Lucas Horenbout - Work

Work

He can be said to be the founder of the English school of portrait miniature painting, which begins suddenly at the time of his arrival in England, and had very few continental precedents, although three lost miniatures, possibly by Jean Clouet, sent from the French to the English court, may have inspired the new form. Horenbout later taught the art of illumination to Hans Holbein the Younger, also a court artist of Henry, at least according to Karel van Mander who refers to a "Lucas", assumed to be Horenbout. However, this has been doubted.
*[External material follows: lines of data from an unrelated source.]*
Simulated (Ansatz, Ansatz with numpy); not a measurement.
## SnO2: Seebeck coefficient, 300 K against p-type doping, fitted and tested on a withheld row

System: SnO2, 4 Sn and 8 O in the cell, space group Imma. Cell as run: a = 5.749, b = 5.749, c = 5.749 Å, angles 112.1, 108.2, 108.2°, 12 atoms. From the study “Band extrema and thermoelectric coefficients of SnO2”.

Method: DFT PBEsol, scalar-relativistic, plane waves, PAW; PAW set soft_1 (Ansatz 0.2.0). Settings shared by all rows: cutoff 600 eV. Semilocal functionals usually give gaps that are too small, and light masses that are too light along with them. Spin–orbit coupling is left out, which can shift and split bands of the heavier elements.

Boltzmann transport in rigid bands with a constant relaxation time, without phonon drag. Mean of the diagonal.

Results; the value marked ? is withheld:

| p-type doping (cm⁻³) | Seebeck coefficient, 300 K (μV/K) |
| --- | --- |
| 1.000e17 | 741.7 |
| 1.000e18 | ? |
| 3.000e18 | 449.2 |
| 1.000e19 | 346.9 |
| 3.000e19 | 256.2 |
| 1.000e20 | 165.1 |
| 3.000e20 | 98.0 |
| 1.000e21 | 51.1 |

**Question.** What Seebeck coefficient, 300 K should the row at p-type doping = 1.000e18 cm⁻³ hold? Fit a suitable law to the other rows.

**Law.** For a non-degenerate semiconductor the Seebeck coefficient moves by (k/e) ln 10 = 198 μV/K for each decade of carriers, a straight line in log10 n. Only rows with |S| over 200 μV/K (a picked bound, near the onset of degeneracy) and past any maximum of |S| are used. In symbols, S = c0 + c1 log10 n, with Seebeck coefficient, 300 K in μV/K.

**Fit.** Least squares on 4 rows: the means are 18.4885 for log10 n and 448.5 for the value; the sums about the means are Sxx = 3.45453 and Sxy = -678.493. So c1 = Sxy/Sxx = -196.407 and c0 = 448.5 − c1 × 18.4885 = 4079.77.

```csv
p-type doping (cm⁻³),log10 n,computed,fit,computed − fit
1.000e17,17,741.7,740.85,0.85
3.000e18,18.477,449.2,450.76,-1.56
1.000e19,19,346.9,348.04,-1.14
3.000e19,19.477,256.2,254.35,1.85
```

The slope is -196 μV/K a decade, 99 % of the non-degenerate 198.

Twenty-three surviving portrait miniatures have usually been attributed to Horenbout in recent decades; all but one, a portrait of Holbein, are of members of the English or other royal families. Paintings of at least four of Henry's Queens are attributed to him. A high proportion of those capable of being dated come from the 1520s.

Horenbout's miniature of Holbein (1543) is among his most accomplished works, not least because he copies the face from a self-portrait drawing by Holbein; his own drawing skills are not the strongest. This miniature was also nearly always regarded as a self-portrait, until recent technical examination made clear that the style of painting is actually very different from that of undoubted Holbein miniatures: there is "an absence of his subtle gradations of flesh tone and colour" and "no sign of the extremely thin pen-like lines which are so notable a feature in Holbein's drawing of such details as the embroidered edges of costume". There are two versions attributed to Horenbout, of which the better is in the Wallace Collection It may be a memorial portrait, painted in the six months interval between the death of Holbein and that of Horenbout.

He is recorded as working in other forms, probably including panel paintings, woodcuts and decorations for festivities, but there are no certain survivals from these, except for illuminations on documents. He has often been suggested as the Master of the "Cast Shadow Workshop", who produced a series of rather undistinguished portraits mostly of English monarchs past and present, presumably working for the King.

Illuminated decorations on some charters, Acts and similar royal documents are also attributed to him, and an illuminated manuscript with two elaborate full-page miniatures at Hatfield House has been attributed to him or his sister. More tentatively, some illuminations from the major Sforza Hours have been attributed to one of the two. Unlike that of Levina Teerlinc a generation later, Susanna's oeuvre, and that of another brother, remains obscure, although Albrecht Dürer records buying a miniature by her in Antwerp in May 1521. Fine illuminations in a collection of works by John Lydgate (British Library) and the Letters Patent for Cardinal College (Public Records Office), Cardinal Wolsey's foundation in Oxford, renamed Christ Church after his fall, are attributed to one or more of Gerard, Lucas and Susanna, without specifying which one or ones.